This suggests that if Alex Jones is actually taking on a character, he and that character actually believe all of the same things — unlike, say, Stephen Colbert’s satirical character from The Colbert Report. The only distinction between them would then be tone and delivery, and it’s not one that Kelly Jones thinks matters, especially if the kids are seeing their father deliver the rants at home.

One of Alex Jones’ biggest fans is President Trump. In 2015, Trump told him, “Your reputation is amazing. I will not let you down.” Unsurprisingly, Trump has peddled many of the conspiracy theories that Jones either originates or magnifies, such as Trump’s belief that there were over three million illegal votes cast in the 2016 election or that thousands of Muslims were cheering in New Jersey on 9/11.

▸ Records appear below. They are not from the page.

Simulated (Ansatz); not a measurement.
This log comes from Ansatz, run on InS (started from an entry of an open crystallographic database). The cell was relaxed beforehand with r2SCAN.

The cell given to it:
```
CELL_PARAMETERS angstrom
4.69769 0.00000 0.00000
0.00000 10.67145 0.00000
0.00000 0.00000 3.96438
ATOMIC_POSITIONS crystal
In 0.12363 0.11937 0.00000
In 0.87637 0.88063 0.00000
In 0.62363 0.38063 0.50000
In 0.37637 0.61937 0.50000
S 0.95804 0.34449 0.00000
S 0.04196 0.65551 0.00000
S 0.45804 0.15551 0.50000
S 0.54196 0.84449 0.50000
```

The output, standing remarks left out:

Jones has also suggested that the Sandy Hook mass shooting was a hoax. Erica Lafferty lost her mother in that shooting and has called on Trump to disavow Jones for his conspiracy theories, but Trump has never responded.

And though Jones claims to be nonviolent, his conspiracy theories have actually inspired violence. He was one of the primary trumpeters of “Pizzagate,” the claim that Hillary Clinton and some of her closest aides were operating a pedophilia ring out of a pizza shop in Washington, D.C. called Comet Ping Pong. After Jones recommended his listeners personally investigate, one of them followed through and showed up at the restaurant with a rifle, which he fired. Fortunately, no one was hurt. Jones later apologized for reinforcing the bogus story.

Over the next two weeks, a jury will consider whether Alex Jones is fit to be a parent of the three children he fathered with Kelly Jones. In the meantime, Alex has remarried and his new wife is expecting a child any day now.

UPDATE: In a clip on Saturday, Jones claimed that what he does is “satire,” admitting, “I believe everything I’m basically saying; I believe in my message.” It’s sarcastic when he talks about blowing the planet up, but he stands for most everything else he says.